This work addresses the challenge of achieving reliable multi-fold coverage of critical assets by drone swarms in realistic scenarios characterized by limited communication, absence of global coordination, and potential robot failures. The paper proposes a fully distributed multi-fold coverage algorithm that relies solely on local sensing and communication, dynamically allocating an appropriate number of robots to satisfy heterogeneous redundancy requirements through a lightweight decision-making mechanism—without centralized planning or global information. As the first distributed approach supporting both heterogeneous coverage demands and strong fault tolerance, the algorithm effectively sustains mission continuity under stringent onboard computational constraints, making it suitable for practical deployment in large-scale drone swarms.

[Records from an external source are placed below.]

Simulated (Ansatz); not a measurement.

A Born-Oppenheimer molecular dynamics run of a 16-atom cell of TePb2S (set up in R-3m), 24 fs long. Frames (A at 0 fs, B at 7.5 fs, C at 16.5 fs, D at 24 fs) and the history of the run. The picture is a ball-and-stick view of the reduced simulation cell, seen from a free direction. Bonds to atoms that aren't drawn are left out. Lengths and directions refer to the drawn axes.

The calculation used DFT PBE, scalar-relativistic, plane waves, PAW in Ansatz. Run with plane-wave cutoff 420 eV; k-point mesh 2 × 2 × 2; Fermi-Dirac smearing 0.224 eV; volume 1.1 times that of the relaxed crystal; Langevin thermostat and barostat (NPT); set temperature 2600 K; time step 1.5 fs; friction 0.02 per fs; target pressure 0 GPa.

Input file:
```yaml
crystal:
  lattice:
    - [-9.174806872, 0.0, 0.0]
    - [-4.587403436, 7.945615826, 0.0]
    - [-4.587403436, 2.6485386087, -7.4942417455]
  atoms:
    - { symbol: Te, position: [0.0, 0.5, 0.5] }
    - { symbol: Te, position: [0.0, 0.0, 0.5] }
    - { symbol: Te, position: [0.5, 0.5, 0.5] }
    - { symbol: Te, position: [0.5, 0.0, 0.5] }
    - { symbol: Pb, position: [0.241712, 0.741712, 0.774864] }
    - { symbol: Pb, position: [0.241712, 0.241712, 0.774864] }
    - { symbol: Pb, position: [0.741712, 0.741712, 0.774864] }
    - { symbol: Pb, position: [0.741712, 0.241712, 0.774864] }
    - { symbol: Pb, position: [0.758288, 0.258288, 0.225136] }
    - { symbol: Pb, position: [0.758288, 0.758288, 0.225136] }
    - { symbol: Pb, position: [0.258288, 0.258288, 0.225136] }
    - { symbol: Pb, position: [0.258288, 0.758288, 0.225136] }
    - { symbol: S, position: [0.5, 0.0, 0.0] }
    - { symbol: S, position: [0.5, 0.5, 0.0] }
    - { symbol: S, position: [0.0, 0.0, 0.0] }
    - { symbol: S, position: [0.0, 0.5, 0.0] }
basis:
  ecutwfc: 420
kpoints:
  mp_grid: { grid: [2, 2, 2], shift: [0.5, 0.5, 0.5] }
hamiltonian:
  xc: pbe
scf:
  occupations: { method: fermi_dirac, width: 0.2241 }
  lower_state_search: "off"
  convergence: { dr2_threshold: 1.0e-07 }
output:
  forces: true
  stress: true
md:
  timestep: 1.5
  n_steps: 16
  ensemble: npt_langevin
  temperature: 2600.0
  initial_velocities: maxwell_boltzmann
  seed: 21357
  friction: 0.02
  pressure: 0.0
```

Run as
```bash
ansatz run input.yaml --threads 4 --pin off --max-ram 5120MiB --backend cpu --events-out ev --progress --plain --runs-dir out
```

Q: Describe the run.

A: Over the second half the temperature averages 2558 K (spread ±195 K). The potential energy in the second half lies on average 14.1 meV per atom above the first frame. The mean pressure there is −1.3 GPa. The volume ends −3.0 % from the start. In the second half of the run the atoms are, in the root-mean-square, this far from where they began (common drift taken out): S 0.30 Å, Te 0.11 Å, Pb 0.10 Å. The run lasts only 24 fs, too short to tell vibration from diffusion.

Autonomous drone swarms deployed for surveillance, environmental monitoring, and infrastructure inspection must maintain reliable coverage of critical assets despite robot failures. This requires multicoverage: each asset must be observed by multiple robots for redundancy, with coverage requirements varying by asset importance. While recent work has solved the centralized problem optimally using integer programming, practical deployments face constraints that demand distributed solutions: robots operate with limited communication ranges, onboard computation restricts global planning, and partial system failures must not cause mission abort. We present a distributed multicoverage algorithm for robot swarms operating with local sensing, local communication, and no global coordination.